Chi-Square Goodness-Of-Fit Test¶

In our study of t-tests, we introduced the one-way t-test to check whether a sample mean differs from the expected (population) mean. The Chi-square goodness-of-fit test is an analog of the one-way t-test for categorical variables: it tests whether the distribution of sample categorical data matches an expected distribution.

For example, you could use a chi-square goodness-of-fit test to check whether the race demographics of members at your college or company match that of the entire U.S. population or whether the computer browser preferences of your friends match those of internet users as a whole.

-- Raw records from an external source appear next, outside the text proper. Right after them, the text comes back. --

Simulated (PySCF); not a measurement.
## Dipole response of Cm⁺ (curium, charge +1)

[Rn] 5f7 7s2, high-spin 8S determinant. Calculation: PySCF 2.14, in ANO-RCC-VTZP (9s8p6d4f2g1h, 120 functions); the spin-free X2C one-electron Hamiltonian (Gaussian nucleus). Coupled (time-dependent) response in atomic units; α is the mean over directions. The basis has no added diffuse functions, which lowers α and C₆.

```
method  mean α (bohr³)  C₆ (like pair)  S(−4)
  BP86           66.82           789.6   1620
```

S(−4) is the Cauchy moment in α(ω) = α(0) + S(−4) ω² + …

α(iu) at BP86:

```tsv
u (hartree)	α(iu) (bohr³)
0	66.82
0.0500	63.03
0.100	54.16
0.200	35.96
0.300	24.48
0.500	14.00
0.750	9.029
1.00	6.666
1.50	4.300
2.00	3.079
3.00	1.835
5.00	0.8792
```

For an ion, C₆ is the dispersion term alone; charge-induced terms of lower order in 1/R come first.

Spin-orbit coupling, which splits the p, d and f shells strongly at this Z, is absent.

When working wiht categorical data, the values themselves aren't of much use for statistical testing because categories like "male", "female", and "other" have no mathematical meaning. Tests dealing with categorical variables are based on variable counts instead of the actual value of the variables themselves.

In [1]:
import numpy as np
import pandas as pd
In [2]:
population = pd.DataFrame(
    ["white"] * 100000 +
    ["hispanic"] * 60000 +
    ["black"] * 50000 +
    ["asian"] * 15000 +
    ["other"] * 35000
)

sample = pd.DataFrame(
    ["white"] * 600 +
    ["hispanic"] * 300 +
    ["black"] * 250 +
    ["asian"] * 75 +
    ["other"] * 150
)

print("Population:")
display(population)

print("\nSample:")
display(sample)
Population:
0
0 white
1 white
2 white
3 white
4 white
... ...
259995 other
259996 other
259997 other
259998 other
259999 other

260000 rows × 1 columns

Sample:
0
0 white
1 white
2 white
3 white
4 white
... ...
1370 other
1371 other
1372 other
1373 other
1374 other

1375 rows × 1 columns

In [3]:
population_table =  pd.crosstab(index=population[0], columns='count')
sample_table = pd.crosstab(index=sample[0], columns='count')

print("Population:")
display(population_table)
print("\nSample:")
display(sample_table)
Population:
col_0 count
0
asian 15000
black 50000
hispanic 60000
other 35000
white 100000
Sample:
col_0 count
0
asian 75
black 250
hispanic 300
other 150
white 600

Chi-square tests are based on Chi-Square statistic. You can calculate the chi-square statistic using the following formula.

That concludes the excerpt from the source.